I’m feverish as I type this, literally; my head throbs and I’m burning up, I can barely breathe (only in this surreal state of mind do I want to revisit what happened).
I was sexually assaulted three times my freshman year. The first guy has been expelled. I never filed my own report, but I later heard he preyed on multiple people, and now he’s gone (good riddance).
The second guy I thought was my friend. He’s friends with all my friends; they’re always gushing about him, and I hate it. I hate how he acts so sweet and innocent, and how he still likes my statuses and photos on Facebook. He was drunk when it happened (I don’t think he even remembers).
The third guy is still my friend (how fucked up is that?) I managed to convince myself for over a year that it wasn’t coercion, that I wanted it just as much as he did. “I’m so sorry, I always ask,” he said, and I told him not to worry, because I liked him and knew he would never intentionally hurt me. We’d hooked up before, we hooked up again afterwards, and only a year later as I lay in bed crying to my long distance boyfriend did I come to terms with what happened.

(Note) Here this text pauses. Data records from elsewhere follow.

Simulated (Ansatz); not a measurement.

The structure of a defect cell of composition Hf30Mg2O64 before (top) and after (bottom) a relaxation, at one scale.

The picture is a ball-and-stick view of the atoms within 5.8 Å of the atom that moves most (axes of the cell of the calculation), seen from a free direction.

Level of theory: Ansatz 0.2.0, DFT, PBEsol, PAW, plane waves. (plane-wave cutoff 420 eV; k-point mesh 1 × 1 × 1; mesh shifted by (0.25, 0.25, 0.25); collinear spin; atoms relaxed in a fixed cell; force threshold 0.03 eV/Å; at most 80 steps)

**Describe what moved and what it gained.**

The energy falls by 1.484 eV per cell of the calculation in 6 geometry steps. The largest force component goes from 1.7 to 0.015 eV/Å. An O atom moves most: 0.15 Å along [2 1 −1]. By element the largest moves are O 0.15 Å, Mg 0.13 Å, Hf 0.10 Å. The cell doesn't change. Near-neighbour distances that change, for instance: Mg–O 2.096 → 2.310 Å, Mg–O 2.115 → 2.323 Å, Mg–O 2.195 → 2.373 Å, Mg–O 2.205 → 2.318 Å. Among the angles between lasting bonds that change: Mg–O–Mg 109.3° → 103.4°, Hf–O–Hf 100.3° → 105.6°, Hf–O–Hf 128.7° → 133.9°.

It’s the Saturday night before Valentine's Day and in a few minutes guy number two is going to show up at my house for a surprise party. In my fever dream I slap him and scream at the top of my lungs, but I know that in real life I’ll simply smile and pretend nothing ever happened. I tell myself I don’t want to split up my friend group, even though I know it’s not my fault. No one knows, maybe no one should know, maybe everyone should know, I don’t know, I don’t even know what I’m writing anymore. I just want to curl up and sleep.